I know there are already [two questions](http://stats.stackexchange.com/search?q=multivariate+nonlinear+regression+) on this topic, but neither has an answer.  

I have a set of $N$ experiments. For each experiment, denoted by a vector of predictors $\mathbf{x}$, I measure $m$ values $y(f_1)\dots y(f_m)$ of a quantity $y$ at increasing frequency values. In other words, the result of each experiment is not a scalar but a function of frequency, measured at $m$ different frequencies. I thus have a total of $N\times m $ measured values of $y$.

I have a model for the results of this experiment, which is given by a computer code $g(f, \mathbf{x}, \boldsymbol{\theta})$, where the  $\boldsymbol{\theta}$ are calibration parameters. The setting is very similar to [this question](http://stats.stackexchange.com/questions/264598/modern-approaches-to-nonlinear-regression-which-are-available-in-r), with the added complication that now the output of the code is multivariate (a vector, instead than a scalar).
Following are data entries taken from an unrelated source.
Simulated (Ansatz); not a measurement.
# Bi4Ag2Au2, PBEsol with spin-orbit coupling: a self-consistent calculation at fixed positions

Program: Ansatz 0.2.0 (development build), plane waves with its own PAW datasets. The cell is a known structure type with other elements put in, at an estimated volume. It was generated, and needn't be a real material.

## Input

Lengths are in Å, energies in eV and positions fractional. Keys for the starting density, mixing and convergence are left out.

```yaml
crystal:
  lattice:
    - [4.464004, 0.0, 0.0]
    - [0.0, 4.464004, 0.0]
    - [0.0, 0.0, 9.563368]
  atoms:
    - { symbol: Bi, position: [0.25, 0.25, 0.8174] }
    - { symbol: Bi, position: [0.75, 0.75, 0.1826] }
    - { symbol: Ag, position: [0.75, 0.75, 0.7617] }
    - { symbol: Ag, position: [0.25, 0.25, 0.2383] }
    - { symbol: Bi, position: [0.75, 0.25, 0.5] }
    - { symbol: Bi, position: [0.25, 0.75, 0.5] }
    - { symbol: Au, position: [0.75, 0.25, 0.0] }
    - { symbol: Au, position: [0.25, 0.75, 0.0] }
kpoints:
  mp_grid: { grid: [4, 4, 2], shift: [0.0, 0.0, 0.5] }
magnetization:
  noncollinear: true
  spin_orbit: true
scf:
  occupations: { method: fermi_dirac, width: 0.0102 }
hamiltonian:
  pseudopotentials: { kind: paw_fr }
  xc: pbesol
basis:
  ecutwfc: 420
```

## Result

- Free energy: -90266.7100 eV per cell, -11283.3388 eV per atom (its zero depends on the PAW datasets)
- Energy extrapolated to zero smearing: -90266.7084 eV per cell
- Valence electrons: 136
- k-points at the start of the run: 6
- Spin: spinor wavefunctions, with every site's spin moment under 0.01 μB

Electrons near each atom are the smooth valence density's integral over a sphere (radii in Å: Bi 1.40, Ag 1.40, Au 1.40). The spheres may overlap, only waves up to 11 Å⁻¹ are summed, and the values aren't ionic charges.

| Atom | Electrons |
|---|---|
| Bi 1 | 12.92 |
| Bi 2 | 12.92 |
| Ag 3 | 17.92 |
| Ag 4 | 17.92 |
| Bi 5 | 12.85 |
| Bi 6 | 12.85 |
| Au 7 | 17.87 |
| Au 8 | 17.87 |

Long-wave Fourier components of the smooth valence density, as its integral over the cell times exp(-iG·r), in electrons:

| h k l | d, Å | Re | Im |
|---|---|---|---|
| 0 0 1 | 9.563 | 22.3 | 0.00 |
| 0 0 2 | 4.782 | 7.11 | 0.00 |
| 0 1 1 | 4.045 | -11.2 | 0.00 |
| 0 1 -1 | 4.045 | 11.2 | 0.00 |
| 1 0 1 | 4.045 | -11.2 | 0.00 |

I would like to calibrate my code. I think I could use multivariate multiple nonlinear   least squares . However, I'm only familiar with multiple nonlinear least squares (single output). How do you calibrate on all outputs at once? Also, given a specific experiment, I'm not sure that errors at different frequencies are independent. As a matter of fact, based on past investigations I expect that (**before calibration**) the code results will match the trend in frequency of the measurements, but not the absolute values. What should I do in this case?